I had played other important 3D games before that. I played a lot of Daggerfall Elder Scrolls shortly before, which was an eye-opening open world game. I had played the original open world game Bethesda designed before their fantasy series, Terminator on DOS in the 1990, which had an open world based on LA that was 10x6 miles in size, and felt like a first-person GTA (going into stores and steal, killing civilians) a decade before GTA3 went 3D. I also had played Crashed Bandicoot shortly before, a fair bit, at a Costco, or the first Need for Speed on 3DO a couple years before. I played a lot... a lot of Wolfenstein and Doom, and also a bit of Quake the same summer before. I had played Jumping Flash at least a few months before, too, though I think it released almost a year before. All of these games were pretty defining in what they did for either 3D or open world.
But the first time I ran around the castle field in Super Mario 64 at the Toys R' Us demo kiosk? The first time I played Super Mario 64 at home, and climbed a mountain... and then surfed a turtle shell down it and through an open field? The first time I swam underwater... and explored underwater caves....

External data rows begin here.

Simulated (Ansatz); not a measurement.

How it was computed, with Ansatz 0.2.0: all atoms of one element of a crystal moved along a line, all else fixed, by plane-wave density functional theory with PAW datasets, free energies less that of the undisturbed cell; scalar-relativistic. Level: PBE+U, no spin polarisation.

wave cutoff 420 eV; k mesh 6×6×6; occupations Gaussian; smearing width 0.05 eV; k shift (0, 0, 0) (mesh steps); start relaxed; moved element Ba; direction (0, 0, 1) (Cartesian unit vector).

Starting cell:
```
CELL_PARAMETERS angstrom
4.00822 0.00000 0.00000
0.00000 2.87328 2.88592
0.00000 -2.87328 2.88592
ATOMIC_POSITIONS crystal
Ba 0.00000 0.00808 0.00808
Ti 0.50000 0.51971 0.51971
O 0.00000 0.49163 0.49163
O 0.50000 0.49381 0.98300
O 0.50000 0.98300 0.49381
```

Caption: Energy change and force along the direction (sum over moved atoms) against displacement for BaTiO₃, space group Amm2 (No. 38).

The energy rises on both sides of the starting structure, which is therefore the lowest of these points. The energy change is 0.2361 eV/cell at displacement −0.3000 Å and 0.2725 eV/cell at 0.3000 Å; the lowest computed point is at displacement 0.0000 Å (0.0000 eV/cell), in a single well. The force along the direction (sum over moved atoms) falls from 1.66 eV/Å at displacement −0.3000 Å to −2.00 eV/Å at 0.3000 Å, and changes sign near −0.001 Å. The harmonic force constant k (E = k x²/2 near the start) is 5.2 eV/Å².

Super Mario 64 was a defining 3D game because of how it changed scope and movement. Other games had 3D and maybe even open worlds. But Super Mario 64's combination of its movement, fluidity of action, camera, world and its elevation, and the overall experience of exploration... It was just a defining 3D moment. For me, it is
the moment that really defines 3D gaming. Bethesda's Terminator and Daggerfall better define open world gaming and Quake is still the game I think of when I think about what really defines the basic idea of the modern first-person shooter.
But when it comes to pure fluid simple 3D movement in an environment? I think Super Mario 64.